Re: OCaml binary stripping (was: Re: OCaml 5 again)

2023-07-13 Thread Mark Wielaard
Hi,

On Wed, Jul 12, 2023 at 03:38:35PM -0600, Jerry James wrote:
> On Wed, Jul 12, 2023 at 3:34 PM Richard W.M. Jones  wrote:
> > I looked through the section names with objdump -h and none of them
> > looked unusual.  However I think in the past when we analyzed this we
> > found it was doing something really crazy, like actually appending the
> > bytecode to the file (ie. not using the ELF format at all).
> 
> That was the conclusion I had just come to.  In the unstripped binary,
> the ELF structure accounts for about 700K, but the file size is over
> 3M.  It looks like they really do just append the bytecode to the
> file.

Aha, yeah, then any tool that tries to process the ELF file will
likely just overwrite that or throw it away because it has no way of
knowing that data is even part of the file.

Cheers,

Mark
___
devel mailing list -- devel@lists.fedoraproject.org
To unsubscribe send an email to devel-le...@lists.fedoraproject.org
Fedora Code of Conduct: 
https://docs.fedoraproject.org/en-US/project/code-of-conduct/
List Guidelines: https://fedoraproject.org/wiki/Mailing_list_guidelines
List Archives: 
https://lists.fedoraproject.org/archives/list/devel@lists.fedoraproject.org
Do not reply to spam, report it: 
https://pagure.io/fedora-infrastructure/new_issue


Re: OCaml binary stripping (was: Re: OCaml 5 again)

2023-07-12 Thread Jerry James
On Wed, Jul 12, 2023 at 3:34 PM Richard W.M. Jones  wrote:
> I looked through the section names with objdump -h and none of them
> looked unusual.  However I think in the past when we analyzed this we
> found it was doing something really crazy, like actually appending the
> bytecode to the file (ie. not using the ELF format at all).

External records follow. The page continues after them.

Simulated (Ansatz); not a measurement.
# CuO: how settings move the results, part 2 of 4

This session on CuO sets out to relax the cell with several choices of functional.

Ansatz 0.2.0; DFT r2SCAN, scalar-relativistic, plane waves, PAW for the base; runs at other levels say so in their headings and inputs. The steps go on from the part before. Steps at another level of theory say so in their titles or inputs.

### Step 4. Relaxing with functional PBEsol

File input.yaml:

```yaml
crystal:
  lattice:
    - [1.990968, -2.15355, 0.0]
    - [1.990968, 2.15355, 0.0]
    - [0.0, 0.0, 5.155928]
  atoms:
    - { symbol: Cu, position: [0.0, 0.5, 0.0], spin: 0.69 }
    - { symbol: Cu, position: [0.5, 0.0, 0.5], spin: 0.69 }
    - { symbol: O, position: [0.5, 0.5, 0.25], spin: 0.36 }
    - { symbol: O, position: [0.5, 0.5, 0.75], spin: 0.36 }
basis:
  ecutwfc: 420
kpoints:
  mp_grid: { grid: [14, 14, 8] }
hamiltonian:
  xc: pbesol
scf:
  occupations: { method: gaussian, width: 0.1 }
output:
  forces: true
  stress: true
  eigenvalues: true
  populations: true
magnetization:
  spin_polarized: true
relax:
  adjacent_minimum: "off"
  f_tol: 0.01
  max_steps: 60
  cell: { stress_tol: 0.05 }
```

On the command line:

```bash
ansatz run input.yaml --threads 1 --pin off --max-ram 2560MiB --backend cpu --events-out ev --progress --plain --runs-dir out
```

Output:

That was the conclusion I had just come to.  In the unstripped binary,
the ELF structure accounts for about 700K, but the file size is over
3M.  It looks like they really do just append the bytecode to the
file.
-- 
Jerry James
http://www.jamezone.org/
___
devel mailing list -- devel@lists.fedoraproject.org
To unsubscribe send an email to devel-le...@lists.fedoraproject.org
Fedora Code of Conduct: 
https://docs.fedoraproject.org/en-US/project/code-of-conduct/
List Guidelines: https://fedoraproject.org/wiki/Mailing_list_guidelines
List Archives: 
https://lists.fedoraproject.org/archives/list/devel@lists.fedoraproject.org
Do not reply to spam, report it: 
https://pagure.io/fedora-infrastructure/new_issue


Re: OCaml binary stripping (was: Re: OCaml 5 again)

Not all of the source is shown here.